When It Comes To Children’s Online Safety, Parents Often Ignore Their Own Online Behaviors
It looks like parents need to start practicing what they preach when it comes to respecting boundaries online.
There’s a lot of talk about monitoring kids’ online and social media activity and teaching kids how to navigate their online lives in order to keep them out of cyberbullying and other potential harmful situations. What doesn’t get as many headlines, however, is how a parent’s social media use, namely what and how they post of their children on their own platforms, also plays a massive role in children’s mental health.
A new study by password-manager service 1Password and security software firm Malwarebytes revealed that not only are kids much more savvy than their parents think when it comes to dodging parental controls, but they are also negatively impacted when parents post photos that cross the children’s personal boundaries.

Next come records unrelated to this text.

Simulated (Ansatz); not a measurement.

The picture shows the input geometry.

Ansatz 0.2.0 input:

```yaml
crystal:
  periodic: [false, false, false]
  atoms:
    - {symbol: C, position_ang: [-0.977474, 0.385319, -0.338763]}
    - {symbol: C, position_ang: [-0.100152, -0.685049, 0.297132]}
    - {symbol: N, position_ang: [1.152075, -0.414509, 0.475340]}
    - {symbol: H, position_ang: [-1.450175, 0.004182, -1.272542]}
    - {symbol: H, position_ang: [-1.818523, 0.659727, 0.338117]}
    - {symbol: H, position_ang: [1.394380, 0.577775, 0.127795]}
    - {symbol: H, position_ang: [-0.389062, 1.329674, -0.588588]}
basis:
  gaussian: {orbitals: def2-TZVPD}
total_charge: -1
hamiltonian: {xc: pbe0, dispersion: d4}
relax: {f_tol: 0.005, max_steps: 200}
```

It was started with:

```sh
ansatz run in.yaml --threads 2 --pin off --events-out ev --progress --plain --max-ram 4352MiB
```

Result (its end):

According to the study, which surveyed 1,000 parents and 1,000 Gen Z respondents born between 1997-2009, 79% of parents post “images, videos, or personal information about their kids online,” with 39% believing that “it’s fine to start posting images of their kids as soon as they’re born.” Unfortunately, parents can unknowingly create risks for their own kids by posting without permission.
Posting a birth announcement with an adorable carousel of photos or a particularly silly video of a toddler on Instagram seems pretty standard nowadays. And for the most part, it seems like parents don’t take as much time to think about how these posts will affect their children as they grow; only 34% of parents surveyed said they asked for permission before posting something of their child, and 39% believe that permission isn’t needed, period.
Nearly half (47%) of Gen Z respondents feel that one of the downfalls of the internet is that “anything you do follows you forever,” including that silly but maybe embarrassing video their parent posted years prior.
One out of five parents surveyed said they posted something that embarrassed their child and/or their child asked them to take down, and 12% of Gen Z said they’ve been hurt because of what their parents posted online. One in ten (11%) of Gen Z respondents said they had been stalked or bullied because of something their parent posted.
This clashing expectations for online privacy are telling, to say the least. Parents do what they can in order to teach their children about consent across the board, but somehow, that lesson does not translate when it comes to their own posting habits. Roughly 79% of Gen Z respondents said they wished their parents would ask permission before posting a photo of them online at least some of the time.
“The permission paradox,” as the study calls this disparity, serves as a wakeup call for parents who might be a little post-happy when it comes to their kids. After all, no one, no matter how old they are, is immune to the sweet rush of dopamine that comes with the likes and comments of the digital era. Like any other part of parenting, open communication with your child about online boundaries — both what they post and what other people, including parents, post of them — is vital.